Defense and aerospace analysts think the Marine Corps will have trouble securing a multi-year contract for the V-22 Osprey tilt-rotor aircraft, each of which takes two engines made by Rolls-Royce in Indianapolis.
“The federal budgeting process is in more disarray than I have ever seen it,” said Loren Thompson, chief operating officer the Lexington Institute, a Virginia-based think tank that focuses on defense and other national policy issues. “The ability of military services to conclude multi-year contracts on any program is in question.”
Multi-year contracts lower the costs per aircraft, compared to year-by-year deals, and they allow manufacturers to plan their work for five years at a time, Thompson said.
The current contract for the Osprey doesn’t expire until Sept. 30, 2012, but manufacturers typically develop cost estimates long before expirations. Thompson doesn’t think the federal government’s recent near-shutdown will be a one-time event.
“It’s going to be 18 months of fiscal chaos,” he said.
The fact that House Republicans went against Speaker John Boehner, R-Ohio, in voting to cut the alternate engine program for the F-35 points to a new climate for defense spending, said Richard Aboulafia, aviation industry analyst at Virginia research firm Teal Group.
About 2,500 jobs—mostly in Indiana and Ohio—are tied to development of the engine, and GE has said that figure could nearly double if the project reaches peak production. “The only thing that’s changed is the nature of our politics,” Aboulafia said.
Last month, the U.S. Defense Department issued a 90-day stop-work order after the program was eliminated from the remainder of the 2011 budget. The companies will continue working on the engine, called the F136, but are reassigning most of their people to other projects until the 2012 budget is settled. Rolls-Royce had about 130 people, mostly engineers, working on the F136 in Plainfield and Indianapolis, spokesman George McLaren said.
The Osprey is a much larger, ongoing program for Rolls-Royce. The company has produced more than 450 engines for the Osprey since being selected in 1986, and its $222 million engine-and-services contract in 2009 was more than double the next-largest contract awarded that year.
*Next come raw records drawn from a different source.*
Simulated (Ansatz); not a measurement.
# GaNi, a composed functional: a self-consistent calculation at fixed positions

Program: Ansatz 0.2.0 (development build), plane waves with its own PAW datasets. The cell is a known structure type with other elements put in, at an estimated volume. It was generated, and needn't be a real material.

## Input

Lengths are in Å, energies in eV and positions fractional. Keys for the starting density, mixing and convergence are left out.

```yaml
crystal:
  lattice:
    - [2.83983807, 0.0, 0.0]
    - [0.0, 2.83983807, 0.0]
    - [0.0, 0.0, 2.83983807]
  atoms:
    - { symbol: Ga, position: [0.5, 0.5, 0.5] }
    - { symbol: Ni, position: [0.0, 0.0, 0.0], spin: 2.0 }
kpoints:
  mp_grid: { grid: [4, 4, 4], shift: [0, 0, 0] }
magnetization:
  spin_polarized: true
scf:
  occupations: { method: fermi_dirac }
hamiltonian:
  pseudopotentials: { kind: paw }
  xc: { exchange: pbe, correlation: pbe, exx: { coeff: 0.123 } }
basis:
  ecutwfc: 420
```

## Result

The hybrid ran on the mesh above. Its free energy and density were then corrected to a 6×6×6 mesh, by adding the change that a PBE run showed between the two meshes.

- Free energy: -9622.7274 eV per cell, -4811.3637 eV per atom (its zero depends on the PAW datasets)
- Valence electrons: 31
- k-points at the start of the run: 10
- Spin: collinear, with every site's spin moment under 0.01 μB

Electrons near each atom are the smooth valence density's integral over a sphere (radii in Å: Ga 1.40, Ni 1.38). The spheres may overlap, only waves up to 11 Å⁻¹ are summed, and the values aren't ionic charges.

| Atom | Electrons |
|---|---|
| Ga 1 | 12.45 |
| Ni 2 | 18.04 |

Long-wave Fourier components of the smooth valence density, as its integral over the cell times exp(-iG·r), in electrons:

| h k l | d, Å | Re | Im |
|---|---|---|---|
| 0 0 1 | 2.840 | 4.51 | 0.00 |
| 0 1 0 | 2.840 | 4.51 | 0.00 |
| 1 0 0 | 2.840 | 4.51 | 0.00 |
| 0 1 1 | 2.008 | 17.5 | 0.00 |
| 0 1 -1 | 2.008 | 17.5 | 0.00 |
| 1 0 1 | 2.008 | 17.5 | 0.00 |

Rolls-Royce officials would not provide current information on the Osprey contract, saying only that “we’re proud of the program and look forward to continued service for our customers.”
The Osprey's blades pivot, so it takes off and lands like a helicopter but flies like a plane. Developed by Bell Helicopter and Boeing Co., it has a well-documented track record of technical issues and crashes.
It is also expensive. The Marine Corps’ 2012 budget request for 30 of the aircraft is $2.31 billion, or about $77 million each, said Joseph Katzman, editor-in-chief at Defense Industry Daily.
Katzman and Thompson think the Marine Corps, which favors the Osprey for its unique capabilities, will keep the program going, but they are split on the wisdom of that decision.
“The Osprey has enough political backing to continue,” Katzman said. “Ten years down the line, that could really bite the Marine Corps.”
The Government Accountability Office has documented the Osprey’s maintenance problems, which stem from a huge downdraft that sends sand into the engines.
With the cost of maintenance, Katzman predicted the Marines eventually will face a tough choice. “You start not buying other things to feed this gorilla, or you retire it long before its due date.”
Thompson thinks the Marines have picked a winner for budgetary and tactical reasons. In an article for Forbes earlier this month, he argued that the Osprey is the cheapest rotorcraft the Marines operate, when viewed in terms of cost per seat-mile, because it holds more people and flies farther than a helicopter.
The March 22 rescue of a fighter pilot who crashed in Libya, Thompson wrote, opened a “new chapter in the expanding chronicle of Osprey successes.”